Working to make community accessible to all at local level

By Mary Dennehy

A seminar on how to implement the UN Convention on the Rights of Persons with Disabilities at a local level was recently hosted by South Dublin County Council.

South Dublin County has a population of 278,767 and, according to figures released at the seminar, 36,426 (13 per cent) of that population has at least one disability.

SDCC Implementing the UN CRPD seminar Group image 4 April 2019

According to the figures, the type of disability includes blindness or a serious vision impairment (2,926 people), intellectual disability (4,050 people), deafness or serious hearing impairment (5,242 people), mental health (7,205 people), learning difficulty (8,943 people), difficulty with basic physical activities (17,168 people) and other disabilities, including chronic illness (13,590 people).

Speaking with The Echo after the event, Selina Bonnie, South Dublin County Council’s Disability Liaison, Access and Equality Officer, said: “The seminar had a number of benefits.

“For disabled people in attendance they have a better understanding of their rights and how they can actually realise their rights and access the supports that are there.

“It will also help councillors and council officials to make decisions and deliver services from a more informed position.

“The council is focused on all areas, not just physical access… and is working to make the community accessible to all people.

“Anything that the council is now planning is accessibility proofed, and we’re not just going for the minimum standard.

“We recognise that is just a ‘minimum’ standard and go for excellence where possible.”

Ms Bonnie explained, for example, that the council looks at developments or services from all aspects – including sensory impairment.

The council has also subscribed to the Changing Places Initiative, which encourages the introduction of a changing bench and hoist system in public toilets – with one such facility planned for the new swimming pool in Lucan.

Other practical supports offered to enhance accessibility and inclusion include the provision of a Remote Interpretation Service in County Hall.

South Dublin County Council was also the first council to work with the National Adult literacy Agency in becoming a literacy-friendly local authority.

This approach has helped the council identify any potential literacy-related barriers to customers and staff.

“Some very positive steps have been taken”, Ms Bonnie Said.

“There is always more work to be done and people have very diverse needs but we certainly work hard to do our best.

“That’s why I’m here.

“If a disabled person has a difficulty or can’t access one of our service, they can contact me and I’ll do my best to assist them or put them in touch with the right person or team.”

The seminar on how to implement the UN Convention on the Rights of Persons with Disabilities took place in County Hall, Tallaght, on Thursday, April 4.
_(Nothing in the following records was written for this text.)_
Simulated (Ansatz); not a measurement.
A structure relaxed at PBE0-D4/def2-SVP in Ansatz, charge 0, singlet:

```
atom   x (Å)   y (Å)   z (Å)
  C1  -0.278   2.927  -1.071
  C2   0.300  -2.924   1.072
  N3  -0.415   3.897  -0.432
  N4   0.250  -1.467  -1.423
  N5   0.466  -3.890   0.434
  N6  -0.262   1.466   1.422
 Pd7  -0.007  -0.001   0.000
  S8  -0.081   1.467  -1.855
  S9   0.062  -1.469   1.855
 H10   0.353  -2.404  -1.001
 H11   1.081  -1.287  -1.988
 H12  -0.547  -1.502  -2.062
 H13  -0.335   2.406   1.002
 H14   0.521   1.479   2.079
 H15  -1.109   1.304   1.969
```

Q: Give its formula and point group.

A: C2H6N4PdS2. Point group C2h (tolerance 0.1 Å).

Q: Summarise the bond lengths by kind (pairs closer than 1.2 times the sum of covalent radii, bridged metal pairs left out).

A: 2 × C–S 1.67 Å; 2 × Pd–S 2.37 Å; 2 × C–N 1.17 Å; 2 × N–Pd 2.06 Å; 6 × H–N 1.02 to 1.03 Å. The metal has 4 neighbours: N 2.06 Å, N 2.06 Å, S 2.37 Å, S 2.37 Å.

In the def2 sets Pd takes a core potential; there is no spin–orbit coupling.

The keynote address was delivered by Senator John Dolan, with Dr Iris Elliot, Head of Research at the Irish Himan Rights and Equality Commission and Dr John Bosco Conama, Board Director of the Irish Deaf Society also in attendance.

Dr Conama outlined the Irish sign Language Act 2017, and the practicalities of implanting it at local level.

The seminar was opened up to the wider community and saw councillors, council management, local service providers and residents gather to learn about and discuss inclusion and accessibility in South Dublin County.